Can EAC win the war on illegal ivory trade?

When the East African Legislative Assembly (EALA) resumes its ordinary sitting in Arusha, Tanzania, next week, MPs will pour over a report on the House’s oversight activities on poaching in the region.
East African countries are keen to fight illegal ivory trade in the region. / Net
East African countries are keen to fight illegal ivory trade in the region. / Net

When the East African Legislative Assembly (EALA) resumes its ordinary sitting in Arusha, Tanzania, next week, MPs will pour over a report on the House’s oversight activities on poaching in the region. 

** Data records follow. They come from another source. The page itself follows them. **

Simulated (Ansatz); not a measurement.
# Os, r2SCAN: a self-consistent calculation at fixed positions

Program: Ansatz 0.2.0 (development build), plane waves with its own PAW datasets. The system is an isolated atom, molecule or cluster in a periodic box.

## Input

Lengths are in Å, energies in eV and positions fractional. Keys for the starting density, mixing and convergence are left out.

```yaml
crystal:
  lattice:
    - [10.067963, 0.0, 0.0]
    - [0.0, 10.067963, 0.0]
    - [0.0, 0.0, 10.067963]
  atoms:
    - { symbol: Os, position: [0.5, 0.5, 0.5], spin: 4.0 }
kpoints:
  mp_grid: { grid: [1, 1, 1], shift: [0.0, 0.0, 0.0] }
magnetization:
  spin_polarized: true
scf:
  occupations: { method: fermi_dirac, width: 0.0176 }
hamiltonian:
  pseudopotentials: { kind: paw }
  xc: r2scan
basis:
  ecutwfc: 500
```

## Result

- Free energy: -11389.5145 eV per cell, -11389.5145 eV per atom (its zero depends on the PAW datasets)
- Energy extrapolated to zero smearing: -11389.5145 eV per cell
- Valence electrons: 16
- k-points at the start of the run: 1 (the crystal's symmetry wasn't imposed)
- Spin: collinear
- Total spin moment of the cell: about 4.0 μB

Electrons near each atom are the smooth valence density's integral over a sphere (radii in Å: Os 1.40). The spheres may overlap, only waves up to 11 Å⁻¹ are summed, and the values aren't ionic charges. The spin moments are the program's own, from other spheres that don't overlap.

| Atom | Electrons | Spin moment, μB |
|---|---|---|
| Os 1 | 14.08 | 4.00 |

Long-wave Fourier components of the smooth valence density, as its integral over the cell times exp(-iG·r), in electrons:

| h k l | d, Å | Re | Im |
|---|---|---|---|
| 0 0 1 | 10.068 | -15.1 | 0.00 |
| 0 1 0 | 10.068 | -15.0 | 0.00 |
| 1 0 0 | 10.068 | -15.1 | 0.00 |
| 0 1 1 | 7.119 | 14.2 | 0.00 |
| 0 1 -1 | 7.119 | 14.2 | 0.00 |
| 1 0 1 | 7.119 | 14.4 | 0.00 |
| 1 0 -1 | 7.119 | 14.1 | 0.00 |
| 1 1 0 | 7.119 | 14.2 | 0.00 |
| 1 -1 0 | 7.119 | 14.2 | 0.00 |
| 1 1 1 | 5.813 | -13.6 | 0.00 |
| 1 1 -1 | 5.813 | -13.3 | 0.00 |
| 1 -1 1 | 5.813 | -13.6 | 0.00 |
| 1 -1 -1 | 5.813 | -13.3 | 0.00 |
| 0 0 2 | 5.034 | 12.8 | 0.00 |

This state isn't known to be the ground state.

A report by the standing Committee on Agriculture, Tourism and Wildlife is not yet out but recent indications point to a disturbing wave of ivory smuggling, bringing to question the efficacy of regional efforts to curtail the crime. 


Despite some considerable progress following the first-ever regional anti-illicit trade conference, in 2010, the East African Business Council (EABC) acknowledged that a lot “remains to be done to win the fight against illicit trade.” 


The term, illicit trade, broadly comprises both the trade in illegal goods and services, as well as instances where normally legal goods are traded illegally, affecting all aspects of global social and economic lives. 


Recently Rwanda National Police (RNP) revealed it was holding and investigating 10 people, including four Guinea-Conakry nationals, arrested as they attempted to traffic elephant tusks through the country. 

According to the Deputy Commissioner for Public Relations and Media, Chief Superintendent of Police Lynder Nkuranga, the suspects were arrested “separately” with about 80 kilogrammes of partially processed Ivory, as they attempted to use Rwanda as a transit route to Asia. 

Reports indicate that three-quarters of illegal ivory makes its way to China, while Vietnam is the largest market for rhino horn. 

CSP Nkuranga says preliminary investigations indicate that the tusks were smuggled from Tanzania, although the suspects claim that they got them from the DR Congo. 

“Rwanda can’t be a transit or destination for illegal trade or safe haven for criminals,” Nkuranga said. 

“We have a mandate under both local and international legal instruments, to protect the world’s elephant population and wildlife in general; Rwanda National Police is committed to implementing these legal tools and it is part of the RNP’s international cooperation to fight cross-border crimes.” 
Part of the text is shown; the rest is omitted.